Review: L.A. Noire

Full disclosure: I’ve never played a Rockstar game before, and I understand that this game is atypical for the company, especially since it was made by Team Bondi, an external developer. I’m writing from the perspective, then, of a long-time gamer and lover of films noirs, and not as a GTA or Red Dead fan.

As with any award-winning, well-selling title, L.A. Noire has drawn a lot of criticism since its release several weeks ago, and not all of it is justified. Chief among complaints I’ve seen are the slow pacing, the lack of action proper, and vagueness about the truth (particularly the loose ends at the conclusion of the game). Clearly, people aren’t doing their research.

Ambiguity and high-tension, slow drama are the hallmarks of the noir genre; to complain about their existence merely validates the game’s success as an homage to classics like The Maltese Falcon and Chinatown. Rarely is a game so understated or nonchalant in its handling of the details; that L.A. Noire’s story is as infuriating as it is satisfying is indisputable, if you’re a discerning player. I realize not everyone is — and if you’re more a fan of neatly-wrapped stories and/or epic firefights, you will probably hate the experience that Rockstar provides here.

Moreover, while I have always been clear in my belief that ESRB guidelines need to be more strictly adhered to (by players and parents alike), I think this game demands a reiteration of the point: this is an M-rated game, and it definitely earns its rating. The game doesn’t shy away from drug abuse, psychosis, adultery, rape, molestation, nudity, or torture. It is made by adults, for adults, and is neither proper (nor, likely, enjoyable) for younger audiences.

L.A. Noire invites you to follow Cole Phelps, soldier-turned-cop in 1947 Los Angeles, California, as he climbs through the ranks of the LAPD in pursuit of justice, commendation, and maybe a little redemption. Story progression is fairly straightforward: work a few cases, get transferred to a new desk assignment (in addition to opening patrol, the desks are Traffic, Homicide, Administrative Vice, and Arson). Each case requires you to visit a crime scene, look for clues, interview witnesses, and eventually make arrests/formal accusations.

L.A. Noire is the most character-driven game I’ve ever played, thanks to new technology which allows for actor facial and body movements to be captured in minute detail. Characters can have nervous tics, shifty eyes, or slight grins without looking epileptic or cartoony. This, coupled with absolutely stellar writing, generates a host of deeply believable, memorable characters, and goes a long way to make Noire’s story extremely compelling.

Much of the gameplay seeks to exploit the new technology, ostensibly forcing the player to actually read a character’s face to determine whether they’re being flexible with the truth. This is an excellent idea conceptually, but it falls apart in execution. Characters so rarely tell the truth that the game trains you to assume falsehood for every person who can’t look you straight in the face; consequently the timid and grieving are often castigated for their timidity, accused of bold-faced lying, conspiracy, and even murder as they try to cope with the grave reality of what has just been told to them. Phelps has zero tolerance for anything less than complete truth, and the mere act of “doubting” tends to result in a vicious tirade. I often found myself wanting to pull Cole aside and tell him to calm down — “I didn’t mean she killed him; I just think she should try a little harder to remember last night. Don’t flip out on her.”

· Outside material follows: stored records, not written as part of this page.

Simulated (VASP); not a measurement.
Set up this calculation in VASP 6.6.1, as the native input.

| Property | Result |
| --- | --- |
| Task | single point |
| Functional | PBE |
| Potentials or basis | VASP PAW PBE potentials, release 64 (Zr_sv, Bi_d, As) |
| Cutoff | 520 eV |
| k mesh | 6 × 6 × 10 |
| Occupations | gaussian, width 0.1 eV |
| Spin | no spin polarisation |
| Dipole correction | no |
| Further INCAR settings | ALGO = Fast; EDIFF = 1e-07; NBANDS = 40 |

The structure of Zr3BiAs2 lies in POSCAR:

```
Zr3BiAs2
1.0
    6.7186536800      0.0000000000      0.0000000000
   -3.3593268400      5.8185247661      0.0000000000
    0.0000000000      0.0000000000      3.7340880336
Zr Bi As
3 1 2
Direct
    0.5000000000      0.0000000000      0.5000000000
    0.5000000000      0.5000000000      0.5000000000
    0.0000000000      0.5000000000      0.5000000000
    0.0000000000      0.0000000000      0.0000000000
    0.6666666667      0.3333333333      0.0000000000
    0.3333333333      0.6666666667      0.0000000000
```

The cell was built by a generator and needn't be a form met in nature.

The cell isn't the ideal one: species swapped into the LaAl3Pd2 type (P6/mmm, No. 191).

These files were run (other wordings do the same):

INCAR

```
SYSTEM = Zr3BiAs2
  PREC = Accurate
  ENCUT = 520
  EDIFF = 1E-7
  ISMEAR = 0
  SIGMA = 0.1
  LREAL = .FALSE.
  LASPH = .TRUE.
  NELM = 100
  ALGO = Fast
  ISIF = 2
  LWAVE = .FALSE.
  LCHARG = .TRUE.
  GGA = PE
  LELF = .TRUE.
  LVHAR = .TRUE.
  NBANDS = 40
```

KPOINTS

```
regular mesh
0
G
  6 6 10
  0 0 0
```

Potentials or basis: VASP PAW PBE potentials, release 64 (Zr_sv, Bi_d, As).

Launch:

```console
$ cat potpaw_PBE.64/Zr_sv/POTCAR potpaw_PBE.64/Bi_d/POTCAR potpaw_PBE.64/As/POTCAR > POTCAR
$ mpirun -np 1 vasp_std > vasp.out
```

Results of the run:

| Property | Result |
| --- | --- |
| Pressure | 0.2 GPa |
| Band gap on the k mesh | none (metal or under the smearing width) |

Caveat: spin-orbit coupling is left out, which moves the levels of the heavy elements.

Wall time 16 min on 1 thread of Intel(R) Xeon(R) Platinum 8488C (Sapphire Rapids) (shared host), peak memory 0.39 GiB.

Lying or otherwise, most characters will find some excuse to flee either before or after you interview them, and roughly half the scripted gameplay involves chasing, on foot or in a car, fleeing suspects. Chase scenes are featured in almost every story case; the forty optional “street cases” are almost entirely chases and shoot-outs. Though these chases can occasionally be exhilarating, they are often tedious and predictable; it’s difficult to really “lose” the target unless you hit a particularly nasty obstacle — likewise, in shootouts, the risk of actually dying is almost nonexistent.

Noir is supposed to be drawn-out, but not to the point of excess, and unfortunately the tedium of L.A. Noire sometimes gets excessive. Whether it’s inspecting yet another worthless bottle at a crime scene, waiting in the car for your partner to catch up, watching a cutscene you can’t skip, or tailing just a little too far behind a suspect to actually catch him, the game will inevitably get on your nerves. Usually it’s subtle, though at times (particularly if you’re pursuing 5-star ratings or collectibles) you may actually pause and wonder to yourself “why am I even playing this?”

And as a typical video game, there really isn’t a good answer to that question. Many aspects are patently not fun. The frustration you feel both at the mechanics of the game itself (the delays getting in and out of cars, the idiocy of pedestrians, the slowness with which Phelps handles every piece of evidence) and at the characters’ behavior (one pivotal decision of Cole’s infuriated me primarily because I couldn’t control it, and heretofore had had the illusion that I was in charge of the story) is enough to make even a lover of the experience like me hesitate about recommendations.

Yet there, I’ve said it: I love L.A. Noire.

Why? Well, for one, the story is wonderfully captivating. Team Bondi has done a masterful job of weaving together the most seemingly insignificant things in this game into a web that would make Raymond Chandler proud. In fact, the latter quarter of the game plays as if the developers threw their hands up in the air and said “screw all this gameplay stuff. We’ve got a story to tell here” and what follows is one of the most exciting climaxes (and thought-provoking denouements) I’ve ever seen in a game.

But it’s the city itself that truly shines. On Rockstar’s Social Club site I noticed a bit of trivia which said that over 90% of the downtown portion of the game was faithfully reproduced, down to the company names and signage on storefronts. The soundtrack — a robust offering of 30s and 40s hits — is delivered over a radio which also features full-length radio dramas, timely news reels, and historically-grounded station IDs and advertisements; the effect is that at times you want to just pull over, watch evening slowly fall, and listen to the radio.

And no matter how aggravating the traffic in L.A. is (though once the freeways got put in, I understand it got much, much worse), its existence is quite a marvel. Almost a hundred authentic, extremely detailed cars populate the streets. Traffic lights function on timers and vehicles behave in a fantastically realistic way; sometimes changing lanes without warning, signaling for turns, pulling to the side when your siren’s on. You get a real sense that there are drivers in these cars with lives and places to go; and if, or rather when, you commandeer someone’s car, the things they say to you will make you feel as if you’re a genuine jerk for abusing your position.

L.A. Noire doesn’t really work as an open-world, story-driven game (and I’ll join the crowd saying such a game is inherently impossible). As a story, it works only as well as your interviewing prowess can take it — if you can get all the interview questions right, you’ll get a lot from this game. But Rockstar has given something else, too, which is incidental to both story and game and yet makes all the difference. They have provided a working replica of a real city in a real time with a real history, and they have offered you a chance to explore it at your leisure.

I heartily recommend you take them up on the offer.